Screen Test
The SUN OTTAWA BUREAU carried an article by Alan Findlay yesterday with the title, “Seaport Alert”. Naturally, it caught our attention.
“The thousands of international shipping containers landing on North American shores each day are ‘Trojan horses’ for terrorists and smugglers,” a major port operator warned.
“It is a question of time, in my opinion, that a container will be delivering either a dirty bomb or the goods to help terrorists,” said Greg Gilbert, senior American vice-president for Hutchinson Port Holdings, the world’s largest operator of container ports. “Many people say the best delivery system for a dirty bomb might be a truck or a small boat, but to get it across the ocean it has to be in a container,” he said.
Asserting that the vast majority of containers are tracked and screened, but not inspected, Gilbert went on to say that, “We feel of all the 53 million containers running through our facility in 2006, each one was a Trojan horse. We do not know what was in that container. We can only trust what somebody said.”
Gilbert called on governments to regulate tougher inspections that would include X-rays, radiation screening and checks for container tampering in order to ensure that weapons aren’t being driven up to a Canadian or American port. Gilbert estimated the cost of higher security measures to be no more than $ 20 on a container with contents worth $ 65,000 to $ 70,000 on average.
Senator Colin Kenny, chairman of the Senate committee on national defense and security, said Gilbert’s comments were remarkable in their candor compared with other port operators.

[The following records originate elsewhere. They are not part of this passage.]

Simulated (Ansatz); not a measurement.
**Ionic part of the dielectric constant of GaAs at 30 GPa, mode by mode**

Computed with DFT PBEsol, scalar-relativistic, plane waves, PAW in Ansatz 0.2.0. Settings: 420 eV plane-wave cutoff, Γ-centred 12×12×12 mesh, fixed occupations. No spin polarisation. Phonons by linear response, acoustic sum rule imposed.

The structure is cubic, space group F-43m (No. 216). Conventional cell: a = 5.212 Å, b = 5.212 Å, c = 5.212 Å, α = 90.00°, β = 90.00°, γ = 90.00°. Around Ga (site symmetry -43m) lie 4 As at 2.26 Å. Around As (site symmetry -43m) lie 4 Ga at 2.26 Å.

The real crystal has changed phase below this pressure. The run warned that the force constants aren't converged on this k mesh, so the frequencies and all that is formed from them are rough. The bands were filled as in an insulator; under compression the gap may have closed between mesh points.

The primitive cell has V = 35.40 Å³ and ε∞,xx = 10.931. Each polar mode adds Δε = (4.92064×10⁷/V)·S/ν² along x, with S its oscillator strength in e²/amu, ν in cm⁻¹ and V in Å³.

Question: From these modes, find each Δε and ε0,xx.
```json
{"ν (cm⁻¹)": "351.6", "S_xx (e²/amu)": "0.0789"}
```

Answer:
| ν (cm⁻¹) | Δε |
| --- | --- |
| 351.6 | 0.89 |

Without tighter security regulations in the U.S., Canada and Mexico, such as security screening of port workers, ships will simply steer toward the cheapest and quickest port available, he said … whatever that’s supposed to mean.
[Hutchison Port Holdings operates 43 ports around the globe, and if anyone is in a position to vouch for, or criticize, the efforts of the U.S. Department of Homeland Security over the last five years, the senior Vice-president of Hutchison certainly is. His comments tell us that our security professionals are sitting on their hands.
Mr. Paul Harris reminds us that we taxpayers have spent more than $ 139 billion for such ineptness.
We could have built thousands of our own patented container ships with and created hundreds of thousands of jobs with a lot less money. Our “homeland”would now be absolutely secure if all containers were inspected while these patented ships were underway. Instead we’re hearing, from real authorities, that we’re being snookered.